EX-99.2 15 d316480dex992.htm EX-99.2 EX-99.2

Exhibit 99.2

CONSENT OF WELLS FARGO SECURITIES, LLC

Exterran Corporation

11000 Equity Drive

Houston, TX 77041

Attention: Board of Directors

 

RE:

Proxy Statement / Prospectus the (“Proxy Statement/Prospectus”) of Exterran Corporation (“Exterran”) and Enerflex Ltd., which forms part of the Registration Statement on Form F-4 of Enerflex Ltd. (the “Registration Statement”)

Members of the Board of Directors:

We hereby consent to the inclusion of our opinion letter, dated January 23, 2022, to the Exterran Board of Directors as Annex B to the Proxy Statement/Prospectus included in the Registration Statement filed with the Securities and Exchange Commission as of the date hereof and the references to our firm and our opinion in such Proxy Statement/Prospectus under the headings “Summary—Opinion of the Financial Advisor to Exterran—Opinion of Wells Fargo Securities, LLC,” “The Exterran Merger Proposal—Background of the Merger,” “The Exterran Merger Proposal—Recommendation of the Exterran Board; Exterran’s Reasons for the Transaction,” “The Exterran Merger Proposal—Opinion of the Financial Advisor to Exterran” and “The Exterran Merger Proposal—Certain Unaudited Prospective Financial Information.”

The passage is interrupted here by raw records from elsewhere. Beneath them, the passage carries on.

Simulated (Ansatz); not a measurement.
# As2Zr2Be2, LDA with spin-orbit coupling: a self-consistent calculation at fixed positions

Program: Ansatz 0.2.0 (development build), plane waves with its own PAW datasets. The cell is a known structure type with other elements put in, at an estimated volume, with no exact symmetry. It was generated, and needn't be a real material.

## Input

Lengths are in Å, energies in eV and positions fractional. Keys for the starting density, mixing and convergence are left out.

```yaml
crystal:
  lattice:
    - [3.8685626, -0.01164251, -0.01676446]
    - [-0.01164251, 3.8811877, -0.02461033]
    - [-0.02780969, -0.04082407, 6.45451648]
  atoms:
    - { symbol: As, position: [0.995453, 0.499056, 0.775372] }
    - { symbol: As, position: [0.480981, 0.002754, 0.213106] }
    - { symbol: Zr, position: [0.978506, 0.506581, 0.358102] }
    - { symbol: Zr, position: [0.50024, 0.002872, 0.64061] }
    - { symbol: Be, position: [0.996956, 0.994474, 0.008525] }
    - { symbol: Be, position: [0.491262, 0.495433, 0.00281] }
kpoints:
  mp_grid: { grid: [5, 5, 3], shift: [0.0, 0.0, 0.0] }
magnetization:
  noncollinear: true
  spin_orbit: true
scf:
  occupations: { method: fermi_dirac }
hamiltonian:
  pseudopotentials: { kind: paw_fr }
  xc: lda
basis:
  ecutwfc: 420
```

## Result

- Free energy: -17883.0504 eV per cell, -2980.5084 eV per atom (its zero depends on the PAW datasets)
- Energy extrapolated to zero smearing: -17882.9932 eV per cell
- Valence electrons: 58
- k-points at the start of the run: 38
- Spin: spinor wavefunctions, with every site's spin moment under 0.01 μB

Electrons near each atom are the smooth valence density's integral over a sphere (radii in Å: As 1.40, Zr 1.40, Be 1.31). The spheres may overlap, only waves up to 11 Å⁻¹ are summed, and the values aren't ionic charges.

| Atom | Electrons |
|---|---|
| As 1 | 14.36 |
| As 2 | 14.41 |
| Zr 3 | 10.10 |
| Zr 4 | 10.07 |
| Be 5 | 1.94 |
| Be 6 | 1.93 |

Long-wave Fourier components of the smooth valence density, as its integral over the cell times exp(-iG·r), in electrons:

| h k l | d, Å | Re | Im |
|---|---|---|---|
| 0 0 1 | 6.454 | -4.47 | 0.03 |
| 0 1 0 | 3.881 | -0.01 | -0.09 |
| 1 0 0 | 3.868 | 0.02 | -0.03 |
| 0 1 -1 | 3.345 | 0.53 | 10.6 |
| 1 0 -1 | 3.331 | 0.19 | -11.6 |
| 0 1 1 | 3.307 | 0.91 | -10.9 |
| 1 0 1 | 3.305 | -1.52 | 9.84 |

The foregoing consent applies only to the Registration Statement being filed with the Securities and Exchange Commission as of the date hereof and not to any other amendments or supplements thereto, and our opinion is not to be used, circulated, quoted or otherwise referred to for any other purpose, nor is it to be filed with, included in or referred to in whole or in part in any other registration statement (including any subsequent amendments to the above-mentioned Registration Statement), proxy statement or any other document, except in accordance with our prior written consent.

In giving our consent, we do not admit that we come within the category of persons whose consent is required under Section 7 of the Securities Act of 1933, as amended, or the rules and regulations of the Securities and Exchange Commission thereunder, nor do we admit that we are experts with respect to any part of such Registration Statement within the meaning of the term “experts” as used in the Securities Act of 1933, as amended, or the rules and regulations of the Securities and Exchange Commission thereunder.